Tracy's blog

I’m Tracy Au and I have graduated from the Professional Writing program from university. I am an aspiring screenwriter, so this blog is used to promote my writing and attract people who will hire me to write for your TV show or movie. I write a lot about writing, TV, movies, jokes, and my daily life and opinions. I have another blog promoting my TV project at www.thevertexfighter.blogspot.com.

Sunday, August 23, 2015

"Change your attitude, change your office"

Jul. 1 "Change your attitude, change your office": I cut out this article by Gabrielle Bernstein in Metro on Jun. 9, 2014:

Working with others can be a lot of fun, but it can also be your chief source of stress. The fact is, most of us were never taught the art of healthy collaboration, so navigating working relationships can be tricky. In any collaboration, you’re dealing with different personalities and energy. When your energy doesn’t flow with someone else’s, getting even simple things done can be a massive struggle.

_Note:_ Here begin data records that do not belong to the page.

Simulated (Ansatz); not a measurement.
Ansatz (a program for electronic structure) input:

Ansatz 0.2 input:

Throughout my career as an entrepreneur, I’ve worked with many different vendors, agents, assistants and clients. Sometimes the relationships seem to flow naturally, but in other instances it’s been tedious and trying. It’s important to me to have a more efficient and peaceful work life, so over time I’ve developed and committed to some key best practices.
If you struggle to get along with your co-workers, clients or other colleagues, follow these three guidelines. They’re guaranteed to change the energy, increase your productivity and keep the peace.
 

1. It’s not about you

 
Everyone comes to work with his or her own baggage. People show up to the office with neuroses dating back to childhood; fighting their own fear-based stories and limiting beliefs. No matter how much personal growth work someone has done, they’re still clearing old beliefs and behaviors. Therefore, it’s essential to not take other people’s personalities to heart. Their issues truly are not about you. When you can accept that everyone is fighting their own tough battles, you can show up to the office with more compassion.
 

2. Focus on what you can give rather than what you can get

 
When you enter into any kind of work relationship (whether with a boss, a client, a co-worker or someone you’re negotiating with), showing up with a service mentality has a powerful influence on your behavior and the outcome of a situation. This simple change in mindset has a huge effect. Most of us are used to walking into a business situation with a “What can I get?” attitude. Instead, ask yourself, “What can I give?” Bringing forth an energy of service helps other people want to serve you back. Focus on how you can create a space where everyone wins.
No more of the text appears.